Weekly Market Commentary – 2nd August 2019

Did the FED cut rates too soon?
Positive US payroll numbers, strong corporate earnings, and modest growth isn’t normally used as a base case to cut interest rates but this week, the Fed cut interest rates by a quarter percent. The Fed cited muted inflation pressures and implications of global developments as the reasons for its first rate cut in over a decade. Chairman Jerome Powell also left the door slightly ajar for further rate cuts in the near term. The markets which had priced in a rate cut where looking for a more dovish tone from Powell and subsequently reacted negatively when none was forthcoming.

Nevertheless, the Fed could be forced to cut rates further if President Trump’s antics continue. Like a kid in a giant candy store, he is unable to maintain a temporary truce with China. And while we know most G20 agreements are not worth the non-existent paper it is written on, the continued struggle will adversely affect global growth. China has yet to respond to the latest import threats but expect this to dominate headlines for the next few weeks.

US: Earnings recession fears fade away
Fears of an earnings recession are slowly ebbing away as tech results, a key component of the US economy posted positive results. Last week saw Google soundly beat earnings expectations, Facebook performed well albeit a $5bn fine. Only Amazon spluttered after five consecutive quarters of beating market expectations. This week, tech giant Apple reported higher than expected profits boosting its share price by three per cent.  Apple’s wearable segment was the main driver for the uptick in revenue. The smart wearable device sector is booming, around 117 million devices are to be shipped this year with Apple commanding the bulk of sales. Sales for this sector are expected to double by 2022 to become a $27bn market.
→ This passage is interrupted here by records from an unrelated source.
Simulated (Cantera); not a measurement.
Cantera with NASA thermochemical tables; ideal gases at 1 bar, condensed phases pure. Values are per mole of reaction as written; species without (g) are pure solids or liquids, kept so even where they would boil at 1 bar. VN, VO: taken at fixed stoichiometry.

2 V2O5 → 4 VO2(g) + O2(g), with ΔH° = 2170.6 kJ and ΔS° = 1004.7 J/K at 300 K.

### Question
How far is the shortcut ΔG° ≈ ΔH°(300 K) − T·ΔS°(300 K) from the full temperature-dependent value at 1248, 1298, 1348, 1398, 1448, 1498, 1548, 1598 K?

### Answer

Free spending consumers have also helped restaurant, car makers and packaged-foods companies defy expectation. Nestle’s profited from its exclusive rights deal with Starbucks and pet care sales while Proctor & Gamble’s was buoyed by strong detergent and skincare demand. Finally, consumer’s new-found appetite for high end SUV’s drove General Motors results.

UK: Bank of England Leaves Interest Rates Unchanged
The Bank of England (BoE) in a widely expected move this week held interest rates steady. Brexit uncertainty and US-Sino trade tensions being the main reason for maintaining rates. An orderly Brexit could see the central bank hike up rates to stop the economy from running away. On the flipside, a No-Deal could see the BoE cut rates in the near term. The BoE also published its inflation report where it predicts a one in three chance of the economy shrinking by 2020 and inflation is currently at its two per cent target.

Elsewhere, Neptune Investment Management is set to be acquired by Liontrust Asset Management. The deal will see Neptune CEO Robin Geffen step down to spend more time on leading the investment team and the team will be moved over to Liontrust’s London office. As a result of absorbing Neptune, Liontrust’s assets under management will grow by £2.8bn to £17bn.

M&A: The Rise of the Terminals

Recently it has been rare to see a British firm acquire a foreign company but this week, the London Stock Exchange (LSE) bucked the trend by acquiring Refinitiv. The £22bn deal will see the LSE expands its presence in North America and Asia, and more importantly – it will step up its rivalry with Bloomberg. Refinitiv like Bloomberg also produces terminals to be used for trading and research purposes. By purchasing Refinitiv, LSE will become less reliant on transactions-based purchases and move towards a financial data service orientated model. In addition, it will also gain Refinitv’s stake in bond trading platform Tradeweb.

However, this deal is far from wrapped up and is subject to regulatory approval. The antitrust investigation is expected to be lengthy and if the deal isn’t approved, the LSE pay Refinitiv a break fee of £198m.